Are Variable Names Important?

I’ve recently come back from eight glorious and exhausting months of parental leave (can recommend, 5/5 stars). You can imagine that there are a lot of things that have happened at work in those eight months. One new thing is that my team has taken over development of a new piece of software written in the Go programming language.

Now I like Go to a degree. I’m not exited by it, but it is a pragmatic language, it doesn’t feel like it brings much new to the table but you kinda know what you have and it is in many cases a very intuitive language. Also it is very easy to pick and become somewhat productive in it.

I was reading the code and trying to familiarize myself with the software when I realized that almost all variable names are just a single character. My reaction was swift and just, I refactored the variable to more commonly used words, that supposedly convey more meaning. Sent in the PR, got it approved and merged. Problem solved, go drink some tea and feel like you did something useful for a change, right?

When I got home I started thinking, why did I react like that? Is the readability actually impacted? Before we delve any deeper let me give some examples of the type of code that I was reading and how I “fixed” it (just focus on the variable names, not the function names).

func encodeMsg(v *rpb.Request) ([]byte, error) {
    b, err := proto.Marshal(v)
    if err != nil {
        marshalErrors.Inc()
        return []byte{}, fmt.Errorf("could not marshal proto: %v", err)
    }
    d := snappy.Encode([]byte{}, b)
    return d, nil
}

Became:

func encodeMsg(msg *rpb.Request) ([]byte, error) {
    b, err := proto.Marshal(msg)
    if err != nil {
        marshalErrors.Inc()
        return []byte{}, fmt.Errorf("could not marshal proto: %v", err)
    }
    data := snappy.Encode([]byte{}, b)
    return data, nil
}

Similarly, the letter w was often used to represent something which was writable, this was changed to writer in most cases. Also note here that the variable b was not changed. One might also argue that the d variable should have been expanded to something like encodedMsg instead to further reflect what it is, but for now let’s leave that aside.

To me this was instantly more readable, but of course this is very subjective. This got me thinking when I got home: has there been any research into the choice of identifier name on code readability or comprehension?

I did a quick look around and found three articles that seemed interesting. The first The effect of poor source code lexicon and readability on developers' cognitive load by Fakhoury et.al used brain imaging techniques to see if they could try and empirically quantify cognitive load for developers. They found that:

…the presence of linguistic antipatterns in source code significantly increases the cognitive load of developers during programming comprehension tasks.

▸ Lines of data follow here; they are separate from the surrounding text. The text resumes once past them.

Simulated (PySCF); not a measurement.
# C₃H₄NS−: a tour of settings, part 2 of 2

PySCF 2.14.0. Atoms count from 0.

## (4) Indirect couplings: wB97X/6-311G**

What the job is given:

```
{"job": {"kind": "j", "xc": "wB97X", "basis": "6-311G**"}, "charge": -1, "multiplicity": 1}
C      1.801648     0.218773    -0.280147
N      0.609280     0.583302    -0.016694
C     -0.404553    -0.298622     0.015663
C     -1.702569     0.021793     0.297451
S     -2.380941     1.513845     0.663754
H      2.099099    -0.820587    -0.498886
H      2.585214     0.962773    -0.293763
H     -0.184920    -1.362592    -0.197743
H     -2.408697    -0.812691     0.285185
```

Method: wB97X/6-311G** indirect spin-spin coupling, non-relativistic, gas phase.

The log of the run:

While not testing specifically for one character variable names there seems to be a trail worth following. In the next paper Relating Identifier Naming Flaws and Code Quality: an empirical study by Butler et.al.
Looked at several metrics for what they call a “flawed identifier” and paired that with findbugs to see if there was a correlation between the number of issued that findbugs found and the number of flawed identifiers. In their definition the look at both overly long identifiers and overly short (note: just not single character identifiers). They found correlations between both long and short names, and interestingly they also saw that not using dictionary words was correlated with more warnings. That would of course suggest that my msg identifier, which originally was named v, should more aptly be called message.

The third and final paper was: Meaningful identifier names: the case of single-letter variables by Beniamini et.al.

Let’s start with going to the conclusion first, since I actually think it sums up my view:

Finally, we found that specific letters (in addition toi) are in fact strongly associated with certain types and meanings. Using these letters in these specific contexts is there fore expected to be benign and safe, and provides a possible mechanism that explains why use of single letter names had little if any detrimental effect. Indeed, our results should be interpreted as suggesting that certain single letter variable names can be used in some roles; this does not imply that all single-letter variable names are always acceptable.

I was just focusing on comprehension and readability here, there are other reasons why single character names can be problematic, but I think comprehension should be the most important to use programmers. Code is meant to be read, and convey meaning to fellow humans. Bugs can cause financial losses, harm, and as we’ve seen even cause death and every programmer should think on how we can minimize those losses.

Hopefully there will be more research into how we should write more comprehensible code.